Here, the state ${\mathbf{n}}_{\mathbf{2}}\mathbf{>}{\mathbf{n}}_{\mathbf{1}}$, and A=13.6 eV .

Multiply both sides with $\frac{\mathbf{1}}{\mathbf{hc}}$.

$\frac{\mathbf{E}}{\mathbf{hc}}\mathbf{=}\frac{\mathbf{A}}{\mathbf{hc}}\left(\frac{1}{n_1^2}-\frac{1}{n_2^2}\right)$

It is known that

$\frac{\mathbf{1}}{\mathbf{\lambda }}\mathbf{=}\frac{\mathbf{E}}{\mathbf{hc}}$

$\frac{\mathbf{1}}{\mathbf{\lambda }}\mathbf{=}\frac{\mathbf{A}}{\mathbf{hc}}\left(\frac{1}{n_1^2}-\frac{1}{n_2^2}\right)$

(a) Define the wavelength range Lyman series:

The Lyman series is associated with transitions to or from the n=1 level of the hydrogen atom, the shortest wavelength occur between $n_1=1$and $n_2=\infty$.

The wavelength is,

$$\begin{gathered} \frac{1}{{\mathrm{\lambda }}_{\mathrm{L},\mathrm{short}}}=\frac{\mathrm{A}}{\mathrm{hc}}\left(1-\frac{1}{\infty }\right) \\ =\frac{\mathrm{A}}{\mathrm{hc}} \\ {\mathrm{\lambda }}_{\mathrm{L},\mathrm{short}}=\frac{\mathrm{hc}}{\mathrm{A}} \end{gathered}$$

The longest wavelength occur between $n_1=1$and ${\mathrm{n}}_2=2$.

The wavelength is,

$$\begin{gathered} \frac{1}{{\lambda }_{L,long}}=\frac{A}{hc}\left(1-\frac{1}{4}\right) \\ =\frac{3A}{4hc} \\ {\lambda }_{L,long}=\frac{4hc}{A} \end{gathered}$$

The range of the wavelength is just the difference between the longest and shortest wavelengths.

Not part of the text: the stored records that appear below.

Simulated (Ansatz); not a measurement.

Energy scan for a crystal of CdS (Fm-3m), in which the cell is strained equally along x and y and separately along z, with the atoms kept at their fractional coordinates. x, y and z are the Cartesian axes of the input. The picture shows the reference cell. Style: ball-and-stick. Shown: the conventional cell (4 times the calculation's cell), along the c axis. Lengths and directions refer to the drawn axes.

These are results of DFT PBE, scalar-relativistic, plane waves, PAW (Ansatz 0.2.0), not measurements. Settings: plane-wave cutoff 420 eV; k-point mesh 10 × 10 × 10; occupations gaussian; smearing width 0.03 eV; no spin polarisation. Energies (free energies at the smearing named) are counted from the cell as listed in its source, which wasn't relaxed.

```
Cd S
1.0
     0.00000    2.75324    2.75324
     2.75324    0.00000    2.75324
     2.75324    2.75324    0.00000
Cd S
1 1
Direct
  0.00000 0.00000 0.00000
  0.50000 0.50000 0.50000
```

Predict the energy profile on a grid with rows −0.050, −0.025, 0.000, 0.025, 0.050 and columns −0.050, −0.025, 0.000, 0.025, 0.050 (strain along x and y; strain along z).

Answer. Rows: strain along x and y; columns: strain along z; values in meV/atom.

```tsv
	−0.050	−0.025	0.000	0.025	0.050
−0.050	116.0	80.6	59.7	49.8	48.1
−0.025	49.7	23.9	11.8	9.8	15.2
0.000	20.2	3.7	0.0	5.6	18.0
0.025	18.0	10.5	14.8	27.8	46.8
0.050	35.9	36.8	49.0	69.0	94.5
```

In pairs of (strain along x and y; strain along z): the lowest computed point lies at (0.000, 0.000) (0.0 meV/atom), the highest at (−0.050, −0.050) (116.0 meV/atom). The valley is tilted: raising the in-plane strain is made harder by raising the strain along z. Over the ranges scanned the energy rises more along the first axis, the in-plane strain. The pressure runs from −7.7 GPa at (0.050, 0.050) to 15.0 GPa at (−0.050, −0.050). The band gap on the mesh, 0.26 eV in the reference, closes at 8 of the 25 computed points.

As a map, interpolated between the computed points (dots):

$$\begin{gathered} ∆{\lambda }_1={\lambda }_{L,long}-{\lambda }_{L,short} \\ =\frac{4hc}{3A}-\frac{hc}{A} \\ ∆{\lambda }_L=\frac{hc}{3A} \end{gathered}$$

….. (1)

Substitute $4.136\times {10}^{-15}\mathrm{eV}.\mathrm{s}$for h, $3\times {10}^8\mathrm{m}/\mathrm{s}$for c, and 13.6 eV for A in equation (1).

$$\begin{gathered} ∆{\mathrm{\lambda }}_{\mathrm{L}}=\frac{\left(4.136\times {10}^{-15}\mathrm{eV}.\mathrm{s}\right)\left(3\times {10}^8\mathrm{m}/\mathrm{s}\right)}{3\left(13.6\mathrm{eV}\right)} \\ =30.4\times {10}^{-9}\mathrm{m} \\ =30.4\mathrm{nm} \end{gathered}$$

Therefore, the wavelength range is 30.4 nm.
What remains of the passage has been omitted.